The agent’s point was that, as a result of joining the EU, Ireland had gone from being one of the poorest countries in Europe to being one of the richest, and property prices in Dublin had gone through the roof as a result. Surely the same thing was going to happen in the capital cities of the new Eastern European entrants as well?
With hindsight, these agents weren’t exactly wrong, but they weren’t exactly right either.
Prices did go up for sure, and anyone buying property in Prague or Budapest, for example, would have made a tidy profit if they had got into the market at that time. However, the reason was different from the promised ‘Dublin Effect’.
The reason why property prices went up so fast in 2003 and 2004 was very close to the old Wall Street proverb of ‘buy on the rumour, sell on the news’. It was the speculative buying frenzy before EU accession that led to the gains, not as a result of great economic improvements afterwards. In fact prices in Prague and Budapest plateaued shortly after accession.
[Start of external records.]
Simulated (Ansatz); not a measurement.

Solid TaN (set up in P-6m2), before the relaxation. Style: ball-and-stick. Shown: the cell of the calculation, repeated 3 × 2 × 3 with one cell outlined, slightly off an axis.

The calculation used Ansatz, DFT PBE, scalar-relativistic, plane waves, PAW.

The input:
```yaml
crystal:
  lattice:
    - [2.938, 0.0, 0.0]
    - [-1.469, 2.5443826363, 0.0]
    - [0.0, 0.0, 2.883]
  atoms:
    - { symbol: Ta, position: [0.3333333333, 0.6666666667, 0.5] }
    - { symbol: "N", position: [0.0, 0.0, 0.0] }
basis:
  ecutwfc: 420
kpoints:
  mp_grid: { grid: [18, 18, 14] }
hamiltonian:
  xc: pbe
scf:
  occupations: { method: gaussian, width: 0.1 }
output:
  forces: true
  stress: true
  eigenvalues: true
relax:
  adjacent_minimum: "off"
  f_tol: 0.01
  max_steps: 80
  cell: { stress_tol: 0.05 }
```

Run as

This shouldn’t have been too much of a surprise to anyone who thought about the situation logically. Ireland was a tiny country compared to the size of the EU as a whole. Just a small part of the EU budget going into Ireland was able to make a huge difference. But when the ten new members of the EU joined all at once, adding a population of 70 million to the EU compared to Ireland’s 4 million, it should have been obvious that the effects upon each of the Eastern European countries were going to be substantially diluted, although certainly highly beneficial in the long-term.
The next EU related factor that the sales agents are getting excited about is entry into the Euro, a feat that only Slovenia has managed to achieve so far. Despite agents’ best efforts, Slovenia’s adopting the Euro on 1 January 2007 doesn’t seem to have had a huge effect upon property prices, probably due to the fact that prices there are already pretty expensive.
Next is the turn of Malta and Cyprus to join the Eurozone on 1 January 2008 which, again, the agents are making a big song and a dance about.
However, there’s another big change in Eastern Europe happening on 1 January 2008 which no one really seems to be talking about so much, yet which I personally believe could have a bigger impact upon some property prices than Euro entry. This is the enlargement of the Schengen zone to include Lithuania, Poland, the Czech Republic and Slovakia.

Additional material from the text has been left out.